Under pressure from the social democrats among urban voters at the turn of the twentieth century, left-liberalism deliberately latched on to the socially conservative environments in the countryside, and thereby succeeded in reflecting a more deeply rooted trait of individualistic, political culture. ‘Ironically’, Thompson points out, ‘a left liberal political tradition was itself part of the social conservatism of the Schleswig-Holstein countryside’ (2000: 303). I do not dispute the fact that the farmers were conservative. In fact, the same was often the case in Sweden and Värmland. The same kind of conservative individualism and attachment to the land which, in the long run, could promote right-wing extremism was, indeed, at some point congenial to liberalism as well. Whether this strand of argument validates the ‘Sonderweg hypothesis’ with respect to Schleswig-Holstein is however a different matter.
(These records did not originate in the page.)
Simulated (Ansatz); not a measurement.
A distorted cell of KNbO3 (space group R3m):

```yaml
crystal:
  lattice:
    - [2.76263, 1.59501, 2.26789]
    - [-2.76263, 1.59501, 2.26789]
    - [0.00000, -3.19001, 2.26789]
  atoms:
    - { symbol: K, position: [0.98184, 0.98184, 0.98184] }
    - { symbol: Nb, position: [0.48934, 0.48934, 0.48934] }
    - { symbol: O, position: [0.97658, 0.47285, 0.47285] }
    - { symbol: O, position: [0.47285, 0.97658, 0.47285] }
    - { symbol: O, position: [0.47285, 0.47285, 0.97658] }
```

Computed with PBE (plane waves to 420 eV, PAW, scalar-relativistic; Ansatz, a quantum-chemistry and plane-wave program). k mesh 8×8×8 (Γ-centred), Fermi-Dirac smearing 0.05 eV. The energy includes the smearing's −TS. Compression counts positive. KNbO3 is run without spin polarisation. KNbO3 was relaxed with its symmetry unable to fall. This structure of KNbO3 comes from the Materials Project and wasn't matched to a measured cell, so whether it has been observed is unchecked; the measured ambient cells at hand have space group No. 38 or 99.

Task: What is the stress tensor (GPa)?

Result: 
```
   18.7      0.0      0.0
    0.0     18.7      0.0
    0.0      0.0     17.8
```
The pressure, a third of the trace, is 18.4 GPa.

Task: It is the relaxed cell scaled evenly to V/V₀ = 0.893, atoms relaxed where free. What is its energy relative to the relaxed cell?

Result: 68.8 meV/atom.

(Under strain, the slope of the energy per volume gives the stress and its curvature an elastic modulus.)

I will return to this issue at some length in chapter 4, but some contingencies are worth bringing up here, since they point in the direction of the problem of organization and, ultimately, election campaigning. Most importantly, the difference between Sweden and Germany was that the farmers in Schleswig-Holstein organized independently, outside the ranks of parties and the liberal movement, at an earlier stage than was the case in Värmland. By the turn of the twentieth century the farmers in Schleswig-Holstein certainly were not alien to the idea of voting for the liberals. But they preferred to organize separately, in professional and trade organizations, rather than on basis of outright parties (Schultz Hansen 2003: 473–74). We may also add Denmark to this comparison, in order to widen the perspective somewhat. In this case, contrary to both Sweden and Germany, the liberal movement was by and large defined in agrarian terms. The urban–rural cleavage, typical most notably of Swedish liberalism but also of liberalism in Schleswig-Holstein, was a less prominent feature in Denmark (cf. Thomas 1988). German civic and political association was simply ‘compartmentalised’ to a greater extent than in any of the two Scandinavian countries. With or without proxies, presumably this made mobilization and issue structuring, not to speak of societal representation and integration, a more difficult task in Schleswig-Holstein compared to Värmland. Yet, among these differences with respect to historical setting, ideological background conditions, and institutional framework, certain basic similarities in terms of liberal political association do at the same time appear, once we put the two regions side by side.
First of all, ideas on formal organization shared a common root in the ubiquitous hostility towards ‘factionalism’, and in the uncertainty with respect to the distinction between ‘civic’ and ‘political association’. In the case of Prussia/Germany the importance attached to the state added further weight to the suspicion towards mass politics, factionalism, and, ultimately, political parties and partisanship. Secondly, notwithstanding the obvious differences in terms of organizational basis, there were, indeed, similarities precisely with respect to organization. In both Sweden/Värmland and Prussia/ Schleswig-Holstein, liberalism emerged on basis of small-scale urban, middle-class forms of civic association. Whereas this pattern was, in a sense, congenial to contemporary ideas celebrating the role of individual performance, it did at the same time prove ineffective as a means of social cooperation and mass organization although, appearently, for somewhat different reasons. In part this pattern of organizational behaviour was due to the unresolved tension between ‘economic’ and ‘political individualism’ which, particularly before 1850, prevented the formation of more inclusive conceptions of citizenship.
A third common feature which adds up to an explanation of what still turned out as the relative success of liberalism, and to our understanding of liberal political association, is to be found in the regional social, economic, and cultural environment of Värmland and Schleswig-Holstein. These regions illustrate how the sources of modern individualism were not restricted to urban and middle-class environments. In the case of Värmland the popular movements of the late nineteenth century, and most notably organized nonconformism and teetotalism, played an important part in advancing such ideas. This was particularly important in the countryside, which up to then was often untouched by modern forms of civic association. Similarly, such ideas were crucial also to the Pietist movement which, in waves, provoked changes in the social and cultural environment of Schleswig-Holstein. Although perhaps ultimately conservative in outlook, this was also a kind of individualism which could be appreciated among the farmers and rural population, and arguably it served as a link to urban liberalism. As the subsequent split of the Swedish liberal movement or the tensions of liberalism in Schleswig-Holstein illustrates, this urban–rural alliance however proved impossible to sustain in the long run.